‘London Heart or Kiss FM?’:‘Trouble’ in accounts and meta-talk of media engagements in school-based interaction

Alexandra Georgakopoulou

King's College London, UK

WS156: Interfaces between media, speech, and interaction

Recent sociolinguistic studies of media appropriations and references within classroom interaction have documented their interactional affordances and sequential management. More generally, they have stressed their performative roles and their links with speakers’ social identities (e.g. see Rampton 2007). Less is known, however, about how meta-accounts (i.e. talk about, report of) of media engagements in the classroom (and in other contexts) enmesh with daily realities, shaping both local interactions and impacting on social relations and peer-group organization.

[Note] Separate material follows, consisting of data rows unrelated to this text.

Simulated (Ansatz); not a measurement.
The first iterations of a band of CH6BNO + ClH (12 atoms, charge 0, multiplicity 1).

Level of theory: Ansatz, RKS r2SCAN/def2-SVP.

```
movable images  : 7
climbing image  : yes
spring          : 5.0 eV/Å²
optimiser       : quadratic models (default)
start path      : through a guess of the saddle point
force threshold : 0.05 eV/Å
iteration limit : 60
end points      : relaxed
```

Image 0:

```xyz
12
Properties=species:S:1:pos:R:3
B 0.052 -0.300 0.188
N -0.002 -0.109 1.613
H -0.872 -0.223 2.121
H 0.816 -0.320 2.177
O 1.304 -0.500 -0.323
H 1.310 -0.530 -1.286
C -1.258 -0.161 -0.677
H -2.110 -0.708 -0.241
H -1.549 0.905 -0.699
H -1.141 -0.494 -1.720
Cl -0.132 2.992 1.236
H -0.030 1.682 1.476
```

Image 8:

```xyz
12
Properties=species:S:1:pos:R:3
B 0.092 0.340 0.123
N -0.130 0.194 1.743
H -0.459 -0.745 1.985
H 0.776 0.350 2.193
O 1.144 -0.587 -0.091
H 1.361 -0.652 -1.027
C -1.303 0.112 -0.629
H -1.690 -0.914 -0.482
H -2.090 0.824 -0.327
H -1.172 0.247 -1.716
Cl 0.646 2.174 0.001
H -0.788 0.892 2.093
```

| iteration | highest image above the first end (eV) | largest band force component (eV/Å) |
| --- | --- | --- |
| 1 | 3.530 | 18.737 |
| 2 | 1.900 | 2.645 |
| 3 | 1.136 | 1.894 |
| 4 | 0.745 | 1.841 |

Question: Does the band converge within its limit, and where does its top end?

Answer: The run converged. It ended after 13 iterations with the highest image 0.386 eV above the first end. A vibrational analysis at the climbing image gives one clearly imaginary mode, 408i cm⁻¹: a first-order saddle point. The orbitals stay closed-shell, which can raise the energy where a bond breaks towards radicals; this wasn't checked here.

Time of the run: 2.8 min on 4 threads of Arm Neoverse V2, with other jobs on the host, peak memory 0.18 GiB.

This paper focuses on precisely such engagements (ranging from reported interactions on the MSN to text-messages being received and discussed on the spot to talk about music and TV series), which are both a routine phenomenon in the classroom interactional data under study and cover a wide range of (‘old’ and ‘new’) media and modes of engagement. More specifically, the data are part of the ESRC Identities and Social Action Project on Urban Classroom Culture and Interaction (http://www.identities.org.uk) which has employed the methods of ethnographic sociolinguistics to research the inter-animation of ethnic, techno-popular culture and educational identities in the classroom data of fourteen-year old students in a London comprehensive school. Insights from the audio-recorded data analysis are supplemented by extensive fieldwork, interviews with the participants and the teachers, playback sessions of selected key-excerpts, and a survey conducted by one of our team members, Caroline Dover (2007), on the types and frequency of references to techno-popular culture resources in the data of five focal participants.

The analysis specifically focuses on data from two female focal participants and on two discursive instances of media engagements: a) accounts (I have called these elsewhere small stories of breaking news) that report some kind of ‘trouble’ in media engagements (e.g. interactions that have gone wrong, inappropriate conduct of characters talked about with social consequences for the tellers, etc.) and b) meta-talk about media engagements that also engenders ‘trouble’ in that the participants may not know of, have access to, recognize or approve of one another’s media engagements.

I will show how both activities take us away from the often celebratory accounts of media references in young people’s interaction towards an approach that looks into the actions that such instances of trouble routinely accomplish and how they map with the participants’ positions in peer-groups, their educational identities as well as other ascribed or inhabited self-roles. I will also argue that trouble in media engagements makes relevant moral and aesthetic issues and attempt to show how these can be taken into account in the analysis.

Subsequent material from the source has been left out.